3/22/05: De-italicizing
Mar. 22nd, 2005 11:13 pmBopping around among the first few chapters, touching on both Jason and Clarity, trying to nail down the date at the start of each chapter, increasing emotion, focusing on strengthening Jason's motivations.
I put a paragraph of exposition near the top of the second Jason chapter, explaining how long it had been since he'd stolen the biocomputer, what had happened in the interim, and what he hoped to accomplish that day. It's one of several places I've increased exposition in these early chapters. I know that generally exposition is a bad thing, but I've been trying to "use exposition as ammunition" (Carol Emshwiller) and I'm using it only in those places where I see I haven't put enough information on the table (being too mysterious, or just too wrapped up in my own universe).

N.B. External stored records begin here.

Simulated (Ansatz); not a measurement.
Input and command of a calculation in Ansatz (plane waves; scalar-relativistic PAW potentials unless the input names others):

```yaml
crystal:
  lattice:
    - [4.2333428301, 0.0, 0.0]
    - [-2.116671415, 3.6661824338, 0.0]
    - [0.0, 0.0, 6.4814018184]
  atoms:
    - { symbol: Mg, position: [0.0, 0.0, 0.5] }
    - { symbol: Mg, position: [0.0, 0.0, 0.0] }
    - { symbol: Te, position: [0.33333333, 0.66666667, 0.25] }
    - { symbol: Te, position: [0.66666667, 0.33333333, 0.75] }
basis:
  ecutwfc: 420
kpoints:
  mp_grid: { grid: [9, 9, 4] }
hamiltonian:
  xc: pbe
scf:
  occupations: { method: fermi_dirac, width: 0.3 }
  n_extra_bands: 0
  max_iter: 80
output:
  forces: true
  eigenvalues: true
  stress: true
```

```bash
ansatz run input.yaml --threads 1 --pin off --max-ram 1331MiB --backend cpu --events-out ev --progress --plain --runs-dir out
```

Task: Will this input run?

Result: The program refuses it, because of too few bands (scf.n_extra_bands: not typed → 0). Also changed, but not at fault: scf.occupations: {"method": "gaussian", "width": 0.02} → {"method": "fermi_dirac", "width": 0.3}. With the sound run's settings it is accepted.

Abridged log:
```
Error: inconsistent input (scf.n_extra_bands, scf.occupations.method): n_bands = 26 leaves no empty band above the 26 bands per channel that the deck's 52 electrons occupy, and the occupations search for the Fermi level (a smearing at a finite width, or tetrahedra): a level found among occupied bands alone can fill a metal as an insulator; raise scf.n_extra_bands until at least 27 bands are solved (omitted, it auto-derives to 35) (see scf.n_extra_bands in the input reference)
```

I've also given Jason a ring to wear -- his mother's ring, which he found in his parents' safe-deposit box, and which he will look at whenever he questions whether he's doing the right thing. I suspect I'm going to have to find a big payoff for that ring in the last few chapters (along with Sienna's father's watch, which kind of vanishes), but it should be a useful tool... it'll be interesting to see how Jason reacts to the thought of selling it when he and Sienna are on the run and short of cash.
The other big change tonight was realizing that "I don't want to do that, he thought" is a lot weaker than "He didn't want to do that." The former is narrative about the character's thoughts; the latter is the character's thoughts as narrative, and puts the reader more firmly in the character's head. I did a global search for underlines and killed most of them, saving them for emphasis, foreign words, telepathy, and a few places where I want to indicate a character is thinking in words rather than in concepts. In general I see I used these underlines a lot more in the early chapters... I think this means I started realizing and applying this technique subconciously before I really understood it.
I'm not going to make fifty hours of editing this month. So be it. I didn't make 40,000 words during NaNoWriMo, either, and it was still worthwhile.
(no subject)
Date: 2005-03-23 10:23 am (UTC)I'm curious about "exposition as ammunition" -- it's a great phrase, which I think I get, but I'd love to hear an example or two.
(no subject)
Date: 2005-03-23 03:22 pm (UTC)The basic idea, as I understand it, is that exposition is powerful and should not be overused. Like ammunition, it should be treated as a scarce resource, something to be used only when no other tool can do the job. Or, to use a different metaphor, as a spice rather than a side dish.
Does that help?
(no subject)
Date: 2005-03-23 05:43 pm (UTC)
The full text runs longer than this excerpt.